China and Japan should smash the trammels of old ideas and establish a relationship that enables the two to combat common challenges and face Asia and the world together, policy consultants from both sides said yesterday.
"China and Japan both shoulder important responsibilities and have broad common interests in the fields of peace and development," Zheng Bijian, the chief Chinese member of the seventh meeting of the 21st Century Committee for China-Japan Friendship, said at its closing ceremony.
"We should make efforts to develop Sino-Japanese relations with a global perspective, so as to face issues such as climate change together, jointly promote East Asia cooperation and contribute to stability, peace and prosperity in the region and the world at large," Zheng said.
Established in 2003, the committee is a policy consultation organization for the two governments. Its goal is to bring together intellectuals from both sides to study relations from a broad political, economic, cultural, scientific and technological perspective, and make proposals to the two governments.
During the two-day meeting, 14 consultants discussed how to ensure a successful Japan visit for President Hu Jintao this spring and implement the consensus reached during Japanese Prime Minister Yasuo Fukuda's visit to China last month, Zheng said.
Beijing said during Fukuda's visit that President Hu would pay a State visit to Japan in the "cherry blossom season".
The consultants also discussed ways to boost mutual trust, enlarge common interest and handle sensitive issues, as well as suggesting the establishment of a mechanism for long-term and stable development of bilateral ties.

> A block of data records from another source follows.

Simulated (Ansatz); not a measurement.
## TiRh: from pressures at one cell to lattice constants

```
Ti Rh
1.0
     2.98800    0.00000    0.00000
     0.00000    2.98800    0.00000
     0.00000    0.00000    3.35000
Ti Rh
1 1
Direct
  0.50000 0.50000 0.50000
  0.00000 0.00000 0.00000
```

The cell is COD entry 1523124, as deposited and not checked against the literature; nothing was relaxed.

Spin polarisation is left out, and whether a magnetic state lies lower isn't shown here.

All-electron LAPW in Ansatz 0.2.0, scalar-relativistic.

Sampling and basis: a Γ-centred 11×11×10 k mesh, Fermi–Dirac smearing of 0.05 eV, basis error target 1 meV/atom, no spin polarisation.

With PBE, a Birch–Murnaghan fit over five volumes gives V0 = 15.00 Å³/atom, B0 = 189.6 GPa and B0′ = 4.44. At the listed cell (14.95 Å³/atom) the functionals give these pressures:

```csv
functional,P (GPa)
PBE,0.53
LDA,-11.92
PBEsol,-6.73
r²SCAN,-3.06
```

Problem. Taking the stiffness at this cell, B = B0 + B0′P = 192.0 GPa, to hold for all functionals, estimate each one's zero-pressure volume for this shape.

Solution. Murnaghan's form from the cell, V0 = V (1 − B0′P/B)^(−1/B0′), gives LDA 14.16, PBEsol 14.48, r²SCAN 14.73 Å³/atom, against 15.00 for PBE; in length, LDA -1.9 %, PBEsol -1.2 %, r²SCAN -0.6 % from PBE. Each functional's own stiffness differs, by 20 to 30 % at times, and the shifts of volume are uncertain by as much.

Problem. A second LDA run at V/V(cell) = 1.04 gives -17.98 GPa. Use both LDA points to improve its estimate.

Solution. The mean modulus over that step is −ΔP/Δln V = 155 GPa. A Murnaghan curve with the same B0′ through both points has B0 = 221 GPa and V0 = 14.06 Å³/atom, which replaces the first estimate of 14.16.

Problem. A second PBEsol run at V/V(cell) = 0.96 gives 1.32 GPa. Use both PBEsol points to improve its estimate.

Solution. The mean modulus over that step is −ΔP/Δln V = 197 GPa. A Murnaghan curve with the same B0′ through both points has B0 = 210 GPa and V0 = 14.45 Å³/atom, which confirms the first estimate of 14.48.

After the meeting, Bai Yansong, a CCTV news anchor and committee member, told China Daily he viewed Fukuda's frequent mentioning of "we" and "community of interests" during his speech at Peking University an important change.
"For Sino-Japanese relations, it is no longer the question of 'You' and 'I'. Now we are a community of interests with our feet in Asia and facing the world together," said Bai, who last year produced a TV series entitled Japan in Yan's Eyes to introduce the politics, economy and culture of Japan to a Chinese audience.
Yotaro Kobayashi, Japan's chief committee member, agreed with Bai and suggested maintaining the use of "We" in future bilateral exchanges.
Both Premier Wen Jiabao and Fukuda sent letters of congratulations to the meeting.
The group's final meeting will be held at the end of the year in Japan.
It will yield a final report and mark the end of the consultants' five-year tenure.